The point is role-to-assume. You just pass "the ARN of the role you want to assume," not a stored key. The action internally obtains the OIDC token, calls AssumeRoleWithWebIdentity, and expands short-lived credentials into environment variables. Neither AWS_ACCESS_KEY_ID nor AWS_SECRET_ACCESS_KEY is written anywhere.

Pinning the Action (security): it's no coincidence that the official example fixes configure-aws-credentials with a commit SHA (@e3dd...). Because third-party Actions can be hijacked, pinning with a full SHA rather than a mutable tag like @v4 is the basic defense against supply-chain attacks. Even if you erase keys with OIDC, having a malicious Action steal the temporary credentials puts the cart before the horse.

3. GCP: Workload Identity Federation (WIF)

Going keyless on the GCP side is done with Workload Identity Federation (WIF). The GCP official definition is this. WIF is a mechanism that gives external workloads access to GCP resources "using federated identities instead of a service account key," and it "eliminates the maintenance and security burden associated with service account keys."

A service account key (JSON) is a long-lived secret "game over if it leaks," the same as AWS's long-lived access key. WIF replaces this with a short-lived OAuth 2.0 token.

3.1 The cast: Pool and Provider

WIF has two components (official terms).

• Workload Identity Pool: a container that manages external IDs. The official docs recommend "one pool per non-Google Cloud environment." The image is to create one for GitHub Actions.
• Workload Identity Pool Provider: something that describes the relationship between GCP and your ID provider (here, GitHub). You set GitHub's OIDC issuer here.
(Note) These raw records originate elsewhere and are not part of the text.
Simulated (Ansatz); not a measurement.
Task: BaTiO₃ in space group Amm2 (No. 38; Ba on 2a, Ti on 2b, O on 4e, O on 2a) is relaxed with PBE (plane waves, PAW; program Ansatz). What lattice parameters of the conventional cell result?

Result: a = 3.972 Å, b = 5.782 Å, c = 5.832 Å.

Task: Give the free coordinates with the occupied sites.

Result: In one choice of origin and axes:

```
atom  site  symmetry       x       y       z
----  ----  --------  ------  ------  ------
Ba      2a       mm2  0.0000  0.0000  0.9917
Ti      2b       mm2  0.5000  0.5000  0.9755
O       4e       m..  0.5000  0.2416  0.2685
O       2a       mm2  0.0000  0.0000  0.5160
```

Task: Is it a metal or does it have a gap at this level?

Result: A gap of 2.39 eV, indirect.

3.2 Attribute Mapping and Attribute Condition — narrowing the trust scope

These two decide WIF's safety. They correspond to AWS's sub condition.

Attribute Mapping converts GitHub's token claims to GCP attributes. Write it in CEL (Common Expression Language). Representative examples the official docs show:

• google.subject=assertion.sub (map GitHub's sub to GCP's principal ID)
• attribute.repository=assertion.repository (take in the repository name as a custom attribute)

Attribute Condition restricts "which external ID may be allowed to authenticate" in CEL. The setting the official docs strongly recommend is this.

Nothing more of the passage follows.